This Ice Queen story is just so good. We all know a little about being frozen, I guess… one way or another… and the story just digs into the heart of that so poignantly. And we can’t wait for the melting.
Sheila Dailie says
Yes, I know that I can relate to the frozen state of the Snow Queen. And though emotion is scary, it does its work in thawing us.
As an amateur seamstress, I enjoyed the picture of how we are all connected by many threads. (pg. 139) Then Solnit reminds us of the fairy tales that require spinning whatever is around us for survival. But after surviving, what is to become of those skills, the spider webs, the straw and the nettles? The story continues….
Will Willingham says
Great question. What is to become of the skills we once required to survive, when they are no longer needed in their original context.
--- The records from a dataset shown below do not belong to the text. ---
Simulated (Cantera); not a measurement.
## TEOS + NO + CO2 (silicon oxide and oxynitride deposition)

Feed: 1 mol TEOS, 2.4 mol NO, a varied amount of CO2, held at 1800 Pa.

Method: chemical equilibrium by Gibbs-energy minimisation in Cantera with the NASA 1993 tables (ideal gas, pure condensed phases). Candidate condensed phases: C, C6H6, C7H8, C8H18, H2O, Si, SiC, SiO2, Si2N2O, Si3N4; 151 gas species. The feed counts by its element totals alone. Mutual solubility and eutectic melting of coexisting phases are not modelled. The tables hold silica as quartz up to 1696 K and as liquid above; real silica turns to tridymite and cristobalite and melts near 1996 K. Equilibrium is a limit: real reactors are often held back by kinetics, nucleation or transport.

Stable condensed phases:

All part of transformation.
Ice, once melted, can be used for watering, for drinking, for cleaning.
Sheila Dailie says
Hmmm. Another thread of thought!
Solnit was right—the threads continue to extend outward and interweave.
L. L. Barkat says
Sheila, what a fascinating question. I think Maureen Doallas could write a whole series of poems on these defunct items. (And I’m guessing Tania Runyan could write some insightful, humorous, and arresting flash fiction and Anthony Connolly some evocative creative nonfiction). Hmmmm. 🙂
Megan Willome says
I’m so glad you retold the fairytale because, as usual, Disney screwed it up (although I did love “Frozen” for other reasons). As a girl, I had an old copy of my mom’s collection of Hans Christian Andersen’s stories and read it often.
Will Willingham says
Hadn’t ever heard the story, Megan. I find this, as an adult, my known repertoire of fairy tales was quite slim. As I’ve read Solnit, I’ve gone back to the originals and read them through.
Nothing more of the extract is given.